In addition to the usual reviews and comments you would find on a horror movie blog, this is also a document of the wonderfully vast horror movie section of the video store I worked at in my youth.

Friday, July 6, 2018

That Worked Out Well.


This week's VHS is Alfred Sole's 1976 thriller Alice Sweet Alice.


After a young girl is murdered at her communion ceremony, her sister Alice (Paula Sheppard) becomes the prime suspect. But is she guilty?

No sooner had I picked this VHS up from Rue Morgue's yard sale last month when The Royal announced they would be screening it as part of their No Future series. Perfect!

Alice Sweet Alice was a solid film, but also a strange one for many reasons that I'll get into shortly. The evening's host (I didn't catch his name and the website was no help) made a very valid point that due to being made in the mid-seventies, the film treads a very fine line between giallo and what would become the most popular horror of the next decade – the American slasher. Alice Sweet Alice was much more conscious of its visual style and many other tropes – The Don't Look Now-inspired costume was a striking image in itself – appeared as well.


However, for all its genre leanings there were also several irregularities. Firstly, the inevitable reveal happens very early on at the end of the second act. We then stay with them for a while as they try to cover up their crimes, which leads me into my next point. Alice Sweet Alice oddly has no clear protagonist. As a viewer, we spend time with Alice, her sister Karen (Brooke Shields in her first role), the mother (Linda Miller), the father (Niles McMaster) and even the family priest (Rudolph Willrick). It can be a bit erratic at times.

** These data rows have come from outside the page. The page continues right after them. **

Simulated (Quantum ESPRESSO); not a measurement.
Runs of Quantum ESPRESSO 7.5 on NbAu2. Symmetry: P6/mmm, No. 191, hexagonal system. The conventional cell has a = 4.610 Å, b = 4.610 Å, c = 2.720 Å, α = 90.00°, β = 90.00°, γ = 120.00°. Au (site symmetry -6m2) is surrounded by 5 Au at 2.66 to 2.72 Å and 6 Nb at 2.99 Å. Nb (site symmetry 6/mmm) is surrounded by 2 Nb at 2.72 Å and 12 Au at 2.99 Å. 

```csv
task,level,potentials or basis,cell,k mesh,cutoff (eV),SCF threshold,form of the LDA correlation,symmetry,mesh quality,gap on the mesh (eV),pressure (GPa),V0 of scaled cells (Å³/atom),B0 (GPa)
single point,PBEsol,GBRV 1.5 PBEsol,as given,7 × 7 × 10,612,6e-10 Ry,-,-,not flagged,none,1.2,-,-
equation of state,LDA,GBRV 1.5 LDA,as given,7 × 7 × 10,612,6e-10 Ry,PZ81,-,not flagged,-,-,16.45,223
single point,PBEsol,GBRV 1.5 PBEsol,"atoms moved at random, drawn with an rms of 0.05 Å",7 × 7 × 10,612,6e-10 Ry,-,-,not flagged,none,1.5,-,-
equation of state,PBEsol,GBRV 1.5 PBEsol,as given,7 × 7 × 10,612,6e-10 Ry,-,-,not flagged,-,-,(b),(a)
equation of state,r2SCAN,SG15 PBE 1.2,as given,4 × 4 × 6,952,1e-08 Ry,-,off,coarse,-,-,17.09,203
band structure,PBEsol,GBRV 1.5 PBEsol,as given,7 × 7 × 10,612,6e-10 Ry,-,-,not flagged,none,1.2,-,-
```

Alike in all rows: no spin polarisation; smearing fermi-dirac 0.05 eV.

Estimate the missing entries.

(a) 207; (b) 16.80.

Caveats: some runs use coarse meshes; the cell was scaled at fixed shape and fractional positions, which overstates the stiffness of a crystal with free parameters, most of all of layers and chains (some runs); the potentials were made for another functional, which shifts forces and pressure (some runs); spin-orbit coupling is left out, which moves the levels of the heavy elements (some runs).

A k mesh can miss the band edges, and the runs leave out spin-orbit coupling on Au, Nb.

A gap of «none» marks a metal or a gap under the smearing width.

Though the acting could be a tad melodramatic (Jane Lowry really cranks it to eleven as the suspicious Aunt Ann), the story kept me engaged. A highlight for me was Sheppard as the title character. Nineteen when she took the role, yet somehow managing to pull off playing a twelve-year-old, she sadly only made one other film, Slava Tsukerman's Liquid Sky. She comes off as apologetically devilish regardless of whether or not she's the culprit. At one point, she actually avoids being molested by murdering a kitten. So many emotions!

Paula Sheppard in Alice Sweet Alice.

Alice Sweet Alice was not at all what I was expecting, but I was still pleasantly surprised. Instead of a generic slasher (I initially thought it to be about five years newer than it was), I got a competently executed mystery that contains more than a few jabs at Catholicism. I can get behind that. With all their kneeling and chanting, church services never cease to creep me out. Oh well, whatever gets you through the day I guess.